This is a job for *swoosh* >>>>>>>>> dvnc!!!! Help this wayward minstrel d!!
 
You might be able to get away with it for a little while, but eventually it will end in a train wreck. After while, you will no longer be in the same measure as the drummer. And in rock music, the drummer is the conductor. Everyone gets their beat from the drummer. If your drummer starts to run (get faster), so will the rest of the band. The only place I could see this working is in really heavy, non-melodic Jazz.

However, it is possible to make one time sound like another. Take the drum beat for the song "Kashmir" by Led Zepplin. If you are not counting beats, it almost feel like Bonham's playing a 4/4 beat, but he's actually playin in 3/4 time. On the other hand, you can also make 4/4 sound more like 3/4 by "swinging" the tempo. It's all a matter of accents.

We're used to hearing the accents on certain notes, and in rock music in 4/4 time, we're used to hearing them on the 1 beat and the 3 beat. If you accent the notes in a different place, you can give the song a whole different feel, and give the allusion that you are playing in a different time scale.

If you were to do this though, you couldn't do it with a drum machine. You would have to try this out with a live drummer.
 
Hey bass!

You are truly a sick man, musically speaking, and one after My own heart! :sowrong:

The musical phenomenon you speak of is referred to technically as "superimposing conventional meters on to odd meters," or even vice-versa, depending on your frame of reference. If you need further validation, you can always visit Frank Briggs' Website . I met him, personally, when he was still active in the upstate New York mega sound/mega lights circuit in a now defunct band called "805." They landed a record deal with RCA, but soon lost it, because the RCA record execs felt that Frank's drum lines were "way too busy and cerebral" to coexist peacefully with the other musical works of the day that were present in that genre.

I think that speaks volumes for his drum prowess, Myself...Yup...a REAL virtuoso! 😀

Can't tell I love progressive rock and jazz much....Can you? LOL!!! :firedevil

*GuitarPeteTklr shreds his way into tickling oblivion*
 
This is possible, but as noted, you have to avoid the train wreck at the end. Listen to "Limelight" by Rush, or "Solsbury Hill" by Peter Gabriel. These are two good examples of cleverly masked 3/4 beats.😎
 
I'm late, apparently, 'cause Dave nailed it. You can do it, even if it ain't always easy. It's a matter of how you want to resolve differing time sigs, and where. There's always the jazz method - switch times 'til you resolve. It's tried and true, baby.

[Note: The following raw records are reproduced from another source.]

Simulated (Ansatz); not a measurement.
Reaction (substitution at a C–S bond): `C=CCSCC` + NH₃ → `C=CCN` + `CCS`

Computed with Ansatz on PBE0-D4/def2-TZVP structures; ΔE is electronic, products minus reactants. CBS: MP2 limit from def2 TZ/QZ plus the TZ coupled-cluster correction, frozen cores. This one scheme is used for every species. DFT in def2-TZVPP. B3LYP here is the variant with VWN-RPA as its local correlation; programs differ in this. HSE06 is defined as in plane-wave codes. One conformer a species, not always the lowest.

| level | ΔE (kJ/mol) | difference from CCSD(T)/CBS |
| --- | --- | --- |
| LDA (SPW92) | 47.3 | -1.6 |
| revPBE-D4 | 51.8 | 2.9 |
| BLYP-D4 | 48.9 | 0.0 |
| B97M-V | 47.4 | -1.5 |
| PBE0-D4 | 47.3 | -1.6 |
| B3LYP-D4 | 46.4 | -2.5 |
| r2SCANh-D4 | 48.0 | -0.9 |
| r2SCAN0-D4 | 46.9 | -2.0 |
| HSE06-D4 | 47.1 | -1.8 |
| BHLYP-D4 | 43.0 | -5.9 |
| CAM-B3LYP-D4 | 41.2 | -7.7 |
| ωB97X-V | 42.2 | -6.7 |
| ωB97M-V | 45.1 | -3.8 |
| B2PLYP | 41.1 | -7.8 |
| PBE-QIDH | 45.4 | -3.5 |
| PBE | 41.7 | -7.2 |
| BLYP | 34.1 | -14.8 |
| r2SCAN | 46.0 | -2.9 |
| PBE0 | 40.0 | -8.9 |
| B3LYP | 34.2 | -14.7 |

I'm just impressed that Dave2112 mentioned my fav example in the rock world - Salsburry Hill, by Peter Gabriel. Other cultures have a variety of shifted time sigs, like Javanese Gamelan. It's a matter of resolution, like most things in life. The creativity needed to resolve beautifully is music unto itself...

dvnc
 
Blimey Chaps!!

Where have you guys been for the last 30 years??? Experiments with compound time signatures have been going for a long time in western music and are as old as water in many Eastern cultures, Indian music is a positive labyrinth of arcain meters, it has virtually no harmonic movement but makes up for this with rythmic complexity. If you want to hear how far this kind of thing can go Bass i suggest you listen to a guy called Don Ellis and then come back and tell me how innovative your new track is!

Your idea of 3 against 4 is as old as the hills i,m afraid,as is 3 against 2. This kind of friction between differing meters has been grist to the mill for musicians and composers for centuries, another well known example is Dave Brubeck who has made many albums featuring experiments with time signatures.

Another thing to listen to would be a recording of Stravinskys "The Right of Spring" pick the bones out of that if you can!!
 
Good call, Red. Dunno why I didn't think of Stravinsky. Hadda write a paper on him in my third year of music school in college. Better t'get the sheet music for that one, unless you have a great stereo, a perfect recording, and a phenominal ear for music.